It is the wake-up call we needed. If it was a school report sent home to parents it would read something like this: “Australia has enormous potential, but unfortunately a lack of application has resulted in her not achieving the results she is capable of. If Australia concentrates more, and works harder on achieving outcomes her results will improve immensely.”
Australia’s results in two international studies which compare the abilities of Year 4 students in reading, maths and science with students from other countries are less than flattering.
In mathematics Australian Year 4 students ranked 18th internationally, 25th for science and 27th for reading. There has been little improvement in the maths and science outcomes over the period Australia has participated in the study. It was the first time Australia had been included in the Progress in International Reading Literacy Study and the results show performance problems in all states. Australia’s ranking at 27 out of 45 countries puts the reading abilities of Year 4 students on par with those of Poland, Lithuania and New Zealand.
The most disappointing result, however, and the reason for some swift action is that about one quarter of Australian students did not meet the minimum acceptable standard of proficiency.
These results place new importance on the Gonski Review and its call for more money to be spent on education.
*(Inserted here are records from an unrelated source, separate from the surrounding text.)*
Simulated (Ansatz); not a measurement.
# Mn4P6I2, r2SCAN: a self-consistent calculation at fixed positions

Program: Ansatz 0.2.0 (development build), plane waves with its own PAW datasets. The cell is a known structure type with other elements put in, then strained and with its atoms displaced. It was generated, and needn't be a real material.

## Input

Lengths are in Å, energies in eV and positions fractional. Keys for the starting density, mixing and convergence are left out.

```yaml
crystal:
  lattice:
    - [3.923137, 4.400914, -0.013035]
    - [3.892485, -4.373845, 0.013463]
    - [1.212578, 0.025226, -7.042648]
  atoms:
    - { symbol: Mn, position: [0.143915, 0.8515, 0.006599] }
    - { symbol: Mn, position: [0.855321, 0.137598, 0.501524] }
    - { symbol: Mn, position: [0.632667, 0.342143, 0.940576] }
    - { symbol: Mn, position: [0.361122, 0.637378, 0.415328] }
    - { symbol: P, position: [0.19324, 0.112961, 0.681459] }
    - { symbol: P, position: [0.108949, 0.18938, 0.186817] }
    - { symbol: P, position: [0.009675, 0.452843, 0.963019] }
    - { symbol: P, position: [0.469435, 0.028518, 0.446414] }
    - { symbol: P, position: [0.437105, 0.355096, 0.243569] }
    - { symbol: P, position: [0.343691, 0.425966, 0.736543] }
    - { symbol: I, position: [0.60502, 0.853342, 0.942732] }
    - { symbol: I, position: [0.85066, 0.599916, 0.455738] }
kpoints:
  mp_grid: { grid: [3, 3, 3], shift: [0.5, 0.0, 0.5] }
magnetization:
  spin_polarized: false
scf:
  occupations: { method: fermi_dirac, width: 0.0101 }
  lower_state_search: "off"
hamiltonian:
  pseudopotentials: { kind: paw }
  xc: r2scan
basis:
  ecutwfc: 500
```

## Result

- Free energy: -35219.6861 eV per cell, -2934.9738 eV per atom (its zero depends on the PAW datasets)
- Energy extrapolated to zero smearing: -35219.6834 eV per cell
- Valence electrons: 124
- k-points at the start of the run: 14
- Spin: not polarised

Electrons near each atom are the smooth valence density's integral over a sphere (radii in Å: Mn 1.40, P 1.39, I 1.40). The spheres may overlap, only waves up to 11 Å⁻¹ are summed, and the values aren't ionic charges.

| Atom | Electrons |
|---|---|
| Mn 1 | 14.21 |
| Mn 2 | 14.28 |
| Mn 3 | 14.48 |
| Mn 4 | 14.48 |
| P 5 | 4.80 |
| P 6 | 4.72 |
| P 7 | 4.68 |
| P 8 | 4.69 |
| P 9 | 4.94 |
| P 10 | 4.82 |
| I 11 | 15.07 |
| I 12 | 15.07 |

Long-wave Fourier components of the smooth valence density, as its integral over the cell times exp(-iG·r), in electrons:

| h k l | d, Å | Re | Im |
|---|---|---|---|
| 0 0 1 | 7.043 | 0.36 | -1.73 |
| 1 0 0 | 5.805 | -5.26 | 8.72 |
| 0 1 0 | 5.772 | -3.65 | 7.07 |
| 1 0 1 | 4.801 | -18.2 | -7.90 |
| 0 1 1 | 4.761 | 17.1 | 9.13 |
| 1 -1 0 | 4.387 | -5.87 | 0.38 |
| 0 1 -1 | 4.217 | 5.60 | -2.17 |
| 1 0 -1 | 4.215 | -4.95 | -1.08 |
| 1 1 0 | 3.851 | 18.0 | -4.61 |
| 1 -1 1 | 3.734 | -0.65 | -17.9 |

But what we must understand is why Australia is lagging. Are there issues with the curriculum, are our teachers adequately trained, are there enough resources and is there too much emphasis on other areas of education which impact on a students’ ability to perform in key study areas?
More money needs to be spent in the right areas to achieve the right results. The Gonski Review is a good start. The good news is that by Year 8 Australian students have improved in the rankings, moving to 12th for science and maths.
What these studies show is Australia has to do better and it will come at a price. The longer we leave it, the more children will miss out on reaching their full potential through quality education.